Issues of safety always stir strong emotions and passion. All Mainers, just like all Americans, want their families and their children to be safe, especially when on the road.

When debating or discussing safety issues, hard as it may be, emotions should be checked at the door and policymakers should deal with evidence and facts because that’s the best and perhaps the only way to get to good, strong laws and regulations.

In the most recent heated debate on safety in the trucking industry, the facts and evidence squarely back the actions championed by U.S. Sen. Susan Collins in the soon-to-be enacted omnibus spending bill.

Collins’ language doesn’t “roll back safety,” advance an “anti-safety agenda” or make truck drivers work longer hours as her critics have repeatedly claimed.

The fact is, this small provision does none of this. It gives drivers the flexibility to get rest when they need it and stay off the roads at times of the day when the risk of a crash is highest.

A little history is instructive: After trucking operated for nearly a decade under a driver hours-of-service rule that helped contribute to a 27 percent decline in truck-involved crashes, the Federal Motor Carrier Safety Administration bowed to political pressure in 2010 and began revising the rule.

As a result, the agency imposed new restrictions in 2013 on an existing component of the rule — what is known in the industry as the 34-hour restart. These new restrictions forced drivers to have two periods between 1 and 5 a.m. in their 34-hour restart in order to reset their weekly work and driving clocks. Further, the FMCSA prevented drivers from using this extended rest period more than once in a 168-hour period, or, in plain language, from using it more than once a week.
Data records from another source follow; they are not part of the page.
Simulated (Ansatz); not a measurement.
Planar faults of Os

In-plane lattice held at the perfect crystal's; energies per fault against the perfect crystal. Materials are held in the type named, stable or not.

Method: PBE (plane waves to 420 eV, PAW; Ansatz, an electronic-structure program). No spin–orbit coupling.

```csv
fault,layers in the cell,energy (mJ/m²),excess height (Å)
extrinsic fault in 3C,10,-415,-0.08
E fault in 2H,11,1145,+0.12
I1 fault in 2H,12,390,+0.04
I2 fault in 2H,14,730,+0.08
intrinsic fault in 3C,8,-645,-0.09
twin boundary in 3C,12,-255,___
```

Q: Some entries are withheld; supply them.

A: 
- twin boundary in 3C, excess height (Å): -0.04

The problem with these added one-size-fits-all restrictions is, while the FMCSA claimed they would reduce fatigue and save lives, no one examined whether they would harm safety in unintended ways or how much they really would cost. Once implemented in 2013, trucking found these restrictions raised crash risk for all motorists, which is our primary concern, but they also have hurt drivers’ lifestyles and our industry’s productivity — all for a theoretical safety gain and perhaps even a net increase in crashes.

Let me explain. By requiring the two 1 to 5 a.m. periods, the rule is pushing drivers, dispatchers and logistics managers to modify schedules to have trucks head out on the highway in the early morning hours, which is statistically the riskiest time of day for trucks and cars and school buses to share the road together. The American public knows this, as evidenced by a national poll that showed 67 percent of voters preferred trucks be on the road at night rather than in the morning.

By pushing truck traffic into the morning commuting hours, these restrictions raise crash risk, but that risk was never studied by FMCSA.

Our critics use contemptible hyperbole to continually make the claim that truckers will now be forced to drive outrageous schedules — even though they must recognize the only thing being proposed is to go back to the previous rules that produced indisputable and significant safety improvements. Their argument is disingenuous because they know it is predicated on unlikely, improbable and imaginary logistics.

Thankfully, in the real world, because of Collins and many of her colleagues — including several prominent Democrats on the Senate Appropriations Committee — these restrictions will be suspended until FMCSA fully researches their potential impacts. From an early age, many of us were told to “show our work” when turning in an assignment. Now Congress is holding FMCSA to that same standard when it comes to these rules.

Brian Parke is president and CEO of the Maine Motor Transport Association.